The Murcia region offers a tantalising choice of landscapes and sights, ranging from the chill-out beaches and captivating coves of the Costa Cálida to the medieval magic of its towns. The ancient port of Cartagena has a magnificent array of Roman and Carthaginian ruins, while Murcia is a buzzy regional capital with pleasant parks and a cracking eating scene. Earthquake-damaged Lorca has bounced right back and its lovely old town is looking superb again. To appreciate fully the unspoiled hinterland, you will need your own wheels.
Officially twinned with Miami, Murcia is the antithesis of the city of vice; it’s a sizeable but laid-back provincial capital with a handful of interesting sights and a pleasant, strollable centre. Like Valencia, it is famous for its huerta, a surrounding zone of market gardens dating back to Moorish times, which supply the city’s restaurants with excellent fresh produce and drive a thriving tapas scene. It makes a top spot to visit for a couple of days.
The Sierra Espuña, a 40-minute drive southwest of Murcia towards Lorca, is an island of pine forest rising high into the sky above an ocean of heat and dust down below. Sitting just north of the N340, the natural park that protects this fragile and beautiful environment has more than 250 sq km of unspoilt highlands covered with trails and is popular with walkers, climbers, cyclists and mountain-bikers. Limestone formations tower above the sprawling forests. In the northwest of the park are many pozos de la nieve (ice houses) where, until the arrival of industrial refrigeration, snow was compressed into ice, then taken to nearby towns in summer.
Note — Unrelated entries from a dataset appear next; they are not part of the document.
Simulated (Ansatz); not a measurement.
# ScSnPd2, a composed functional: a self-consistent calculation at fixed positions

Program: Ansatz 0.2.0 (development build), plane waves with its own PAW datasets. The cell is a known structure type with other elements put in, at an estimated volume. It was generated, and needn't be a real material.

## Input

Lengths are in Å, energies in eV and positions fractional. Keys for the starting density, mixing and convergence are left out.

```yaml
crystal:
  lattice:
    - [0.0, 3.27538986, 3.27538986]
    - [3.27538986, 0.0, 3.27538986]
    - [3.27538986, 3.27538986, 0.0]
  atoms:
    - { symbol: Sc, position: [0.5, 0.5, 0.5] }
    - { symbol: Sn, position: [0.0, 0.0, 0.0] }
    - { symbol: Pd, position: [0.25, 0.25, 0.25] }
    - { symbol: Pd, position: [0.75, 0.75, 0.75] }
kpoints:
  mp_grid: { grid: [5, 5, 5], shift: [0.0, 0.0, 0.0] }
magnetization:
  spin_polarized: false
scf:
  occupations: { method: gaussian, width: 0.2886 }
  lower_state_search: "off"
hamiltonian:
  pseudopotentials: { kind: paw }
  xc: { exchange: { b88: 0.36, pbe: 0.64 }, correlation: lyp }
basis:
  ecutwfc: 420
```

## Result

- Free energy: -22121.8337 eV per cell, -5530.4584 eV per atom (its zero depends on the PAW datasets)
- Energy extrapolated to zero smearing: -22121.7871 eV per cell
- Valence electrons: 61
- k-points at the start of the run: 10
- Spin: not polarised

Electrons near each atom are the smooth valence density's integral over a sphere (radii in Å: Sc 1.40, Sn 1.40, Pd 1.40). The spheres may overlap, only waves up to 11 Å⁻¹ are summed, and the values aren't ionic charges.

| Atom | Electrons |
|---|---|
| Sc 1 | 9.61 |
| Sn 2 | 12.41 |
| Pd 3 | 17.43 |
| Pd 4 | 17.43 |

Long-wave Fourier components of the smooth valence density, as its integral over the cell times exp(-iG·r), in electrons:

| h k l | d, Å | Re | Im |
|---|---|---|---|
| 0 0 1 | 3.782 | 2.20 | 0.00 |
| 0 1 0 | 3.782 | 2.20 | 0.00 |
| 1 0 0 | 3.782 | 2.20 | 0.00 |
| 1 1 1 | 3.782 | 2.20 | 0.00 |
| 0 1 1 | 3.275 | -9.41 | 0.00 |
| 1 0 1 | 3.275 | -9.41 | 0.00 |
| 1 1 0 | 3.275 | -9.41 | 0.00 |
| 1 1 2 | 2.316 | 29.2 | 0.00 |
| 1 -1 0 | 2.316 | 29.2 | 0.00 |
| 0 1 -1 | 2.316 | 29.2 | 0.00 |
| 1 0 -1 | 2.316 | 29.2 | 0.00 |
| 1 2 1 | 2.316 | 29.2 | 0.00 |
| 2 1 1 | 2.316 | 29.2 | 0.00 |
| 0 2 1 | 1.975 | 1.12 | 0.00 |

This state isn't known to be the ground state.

The Mar Menor is a 170-sq-km saltwater lagoon whose warm waters are excellent for water sports, including jet-skiing, kitesurfing, kayaking and waterskiing. From the southern side juts La Manga, a narrow 22km peninsula stretched between lagoon and sea, overdeveloped with close-packed high-rise holiday accommodation.
Cabo de Palos, at the peninsula’s southern limit, is much nicer, with a picturesque small harbour surrounded by low-rise restaurants and holiday apartments. The waters around the tiny, protected Islas Hormigas are great for diving; the harbour is lined with dive shops.
At the lagoon’s northern end, Lo Pagán is a mellow, low-rise resort with a long promenade, pleasant beach, and plenty of bars and restaurants. Get locals to show you where to go for natural mud treatments.
Just east lie the Salinas de San Pedro (salt pans), where you can follow a well-signposted path of just over 4km, passing several lagoons favoured by flamingos.